Metal such as Iron Maiden and Metallica can cover only half the themes or mood of the intense mystic altered state; that genre as an expressive medium is restricted.  Mainstream acid-oriented Rock can cover more ground in exploring the world of the intense mystic altered state, because it does not have to restrict itself to constant heaviness. 

Ozzy/Sabbath is ultimately superior to Metallica as an expressive style because Ozzy/Sabbath has always had full room for humor and light beauty, unlike the Metal genre.  Much of the Iron Maiden lyrics seem to have their inspired quality handicapped by a rigid rule of always having to be dark, negative, hardcore.

>>Perhaps my critique of "seriousness" in Rock comes from the technical and academic nature of the posts on this newsgroup.

http://www.egodeath.com/#AlteredStateLyrics

It doesn't get any more straightforward than this set of Web pages.  An explanation of allusions to the mystic altered state is potentially as straightforward and explicit than this.  Where can people find a less "technical and academic" explanation of Rock mysticism than this?  The present posting would as well, and as absurdly, be called "technical and academic". 

This discussion group is technical and academic compared to postings saying just "Dude, too much tripping and my soul's worn thin."  One step simpler than this discussion group will land you in the public newsgroups.
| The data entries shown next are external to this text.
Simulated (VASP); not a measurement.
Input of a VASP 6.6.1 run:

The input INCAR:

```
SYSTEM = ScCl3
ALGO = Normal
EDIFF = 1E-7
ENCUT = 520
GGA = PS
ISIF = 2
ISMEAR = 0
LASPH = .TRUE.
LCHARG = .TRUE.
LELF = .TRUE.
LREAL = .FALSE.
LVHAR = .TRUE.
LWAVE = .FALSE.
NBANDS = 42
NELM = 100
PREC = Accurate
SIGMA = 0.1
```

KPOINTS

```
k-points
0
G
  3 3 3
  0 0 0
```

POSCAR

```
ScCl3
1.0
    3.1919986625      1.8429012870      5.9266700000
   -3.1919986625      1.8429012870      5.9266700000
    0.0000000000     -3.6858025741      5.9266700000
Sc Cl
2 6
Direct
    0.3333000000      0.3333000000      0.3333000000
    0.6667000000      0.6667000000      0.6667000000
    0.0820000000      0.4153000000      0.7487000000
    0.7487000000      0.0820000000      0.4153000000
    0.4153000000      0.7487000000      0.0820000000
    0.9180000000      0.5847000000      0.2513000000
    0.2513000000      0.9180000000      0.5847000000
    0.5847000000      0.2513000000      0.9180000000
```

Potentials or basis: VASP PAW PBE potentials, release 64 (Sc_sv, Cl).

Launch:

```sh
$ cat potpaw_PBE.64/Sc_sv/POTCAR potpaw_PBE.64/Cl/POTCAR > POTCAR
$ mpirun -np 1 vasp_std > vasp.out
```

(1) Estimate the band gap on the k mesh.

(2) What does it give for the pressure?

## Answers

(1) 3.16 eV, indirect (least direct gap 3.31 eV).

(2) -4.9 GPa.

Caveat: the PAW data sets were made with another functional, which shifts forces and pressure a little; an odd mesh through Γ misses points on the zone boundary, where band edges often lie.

If you hate academic bluster, you'll love to hate the existing books that fail to even see the presence of primary religious experiencing in Heavy Rock.  The allusions go right over their heads, so we end up with the familiar combination of sophisticated-sounding blustery explanation, that completely misses the essence, producing a study that pretends to be about certain Rock lyrics, but really ends up being about the ideas embraced by Academia. 

I would like to search more of the books about Rock for real insight -- not just saying that bands used LSD, not just saying that Lucy... is about LSD, but spelling out the allusions to altered-state phenomena in songs far and wide.  The books I've seen have nothing even remotely like that.

Book lists:

Rock as philosophical mystery-religion

http://www.amazon.com/exec/obidos/tg/listmania/list-browse/-/2PTKEDT3LYDKZ

Some of these books on Heavy Rock *might* provide insight.  I wouldn't count on it, but look up "acid", "mystic", "lsd", "psychedelics", and "drugs" in the indexes.

Rush books (Rock group)

http://www.amazon.com/exec/obidos/tg/listmania/list-browse/-/2RLOST1ROMDCA

>>I recently dropped out of a Master's Program, so I am in an anti-academic frame of mind at the moment.  I have more faith in my own intuition and intellectual efforts than in institutional knowledge, much to my own detriment.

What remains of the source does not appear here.